In the course of my first year under Joy’s roof the young man in the attic came to see me several times. His name was David and he had been born and brought up in Whitechapel. He was small in stature, fair-haired, and he always dressed entirely in white. As I soon discovered, he was fond of metaphysical discussion, and tended to tie himself in knots that I could not unravel. I was therefore not sorry when he stopped visiting me. After he had visited me two or three times I thought I ought to pay him a return visit, so went up and knocked on his door. There being no response I pushed open the door, only to close it as quickly and quietly as I could. During the few seconds that it had been open I had caught a glimpse of two naked white bodies chasing each other round the room, one of them belonging to a girl who had been attending my retreats in the Surrey countryside. How the two had met I never knew, as David did not come either to my meditation classes or to my public lectures.
The attic did not remain long unoccupied after David’s departure, his place being taken by a Nigerian student. I hardly ever saw him, for he kept to his room and seemed to spend all his time preparing for his examinations. One afternoon I answered the doorbell to find a neatly dressed young woman standing on the doorstep. She asked if the student lived there, mentioning his name. I replied that he did, and invited her to go straight up the stairs to the attic. Thereafter she came once a week, always on the same day, at the same time, and each time it was I who answered the door when she rang, for Joy was almost as deaf as she was blind and often did not hear the bell. One afternoon, as it happened, she did hear the bell when the young woman rang and answered it herself. What passed between the two women I never knew, but Joy had somehow managed to discover that the young woman had not come to take dictation, as I had assumed, but for a very different purpose, and she had lost no time in confronting the student with her discovery. What do you think he said, she asked me shortly afterwards, still agitated and indignant. He said it was his bodily need. His bodily need indeed! She had given him a month’s notice on the spot. She was not going to have that sort of thing going on in her house. I felt sorry for the poor student and hoped that his next landlady would be more tolerant.

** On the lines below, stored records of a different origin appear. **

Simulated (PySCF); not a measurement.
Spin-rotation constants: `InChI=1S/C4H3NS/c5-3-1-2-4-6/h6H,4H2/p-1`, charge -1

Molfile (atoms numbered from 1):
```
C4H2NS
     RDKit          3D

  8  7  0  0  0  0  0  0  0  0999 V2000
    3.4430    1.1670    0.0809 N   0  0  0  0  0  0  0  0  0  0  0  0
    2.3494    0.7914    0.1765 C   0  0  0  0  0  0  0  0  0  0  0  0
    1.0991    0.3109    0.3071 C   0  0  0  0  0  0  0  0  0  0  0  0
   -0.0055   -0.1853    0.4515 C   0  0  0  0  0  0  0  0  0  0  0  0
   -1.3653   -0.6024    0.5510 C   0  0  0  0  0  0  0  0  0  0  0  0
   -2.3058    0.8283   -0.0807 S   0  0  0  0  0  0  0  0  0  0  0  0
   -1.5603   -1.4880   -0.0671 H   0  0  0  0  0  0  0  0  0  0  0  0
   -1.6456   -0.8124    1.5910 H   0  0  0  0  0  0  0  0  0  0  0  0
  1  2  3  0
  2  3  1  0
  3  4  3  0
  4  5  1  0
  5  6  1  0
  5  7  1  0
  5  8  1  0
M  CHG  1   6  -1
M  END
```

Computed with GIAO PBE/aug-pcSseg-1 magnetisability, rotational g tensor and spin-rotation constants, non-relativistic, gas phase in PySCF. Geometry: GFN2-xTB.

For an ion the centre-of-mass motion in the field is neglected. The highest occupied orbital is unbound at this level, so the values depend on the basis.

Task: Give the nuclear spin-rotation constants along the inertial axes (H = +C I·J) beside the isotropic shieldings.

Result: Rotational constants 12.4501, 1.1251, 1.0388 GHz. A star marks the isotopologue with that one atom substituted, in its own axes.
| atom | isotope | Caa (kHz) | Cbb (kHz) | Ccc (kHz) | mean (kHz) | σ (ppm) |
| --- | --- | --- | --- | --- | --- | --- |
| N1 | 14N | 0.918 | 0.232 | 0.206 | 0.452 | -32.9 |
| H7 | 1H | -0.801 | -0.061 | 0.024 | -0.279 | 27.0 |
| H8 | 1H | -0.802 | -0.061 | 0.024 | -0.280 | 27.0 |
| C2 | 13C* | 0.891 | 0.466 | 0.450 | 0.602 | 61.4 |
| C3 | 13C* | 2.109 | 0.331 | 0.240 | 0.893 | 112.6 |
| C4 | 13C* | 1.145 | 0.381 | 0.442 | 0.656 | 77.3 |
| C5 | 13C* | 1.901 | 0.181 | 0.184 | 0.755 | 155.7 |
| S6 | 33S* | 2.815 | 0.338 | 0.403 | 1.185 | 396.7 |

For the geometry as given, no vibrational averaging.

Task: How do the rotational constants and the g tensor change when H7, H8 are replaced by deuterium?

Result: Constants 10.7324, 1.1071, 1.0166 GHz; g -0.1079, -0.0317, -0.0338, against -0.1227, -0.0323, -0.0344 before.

A few days before I moved to Muswell Hill, Joy told me, with evident satisfaction, that a young married couple would be moving into the basement flat. They would be decorating it at their own expense, she added, and they had told her that they would regard it as a privilege to live there. A privilege to live there! This was the sort of thing Joy liked to hear, as it bolstered up her idea that her house was still a sort of cultural centre. I could forgive her this little weakness, as I knew that she needed not only more tenants but ones on whom she could depend. In the course of the last three years she had more than once been ill in bed and unable to move and I had done her weekly shopping for her along with my own. The young couple would be no less helpful, I hoped. Perhaps they would even join her for coffee at eleven o’clock every Thursday morning.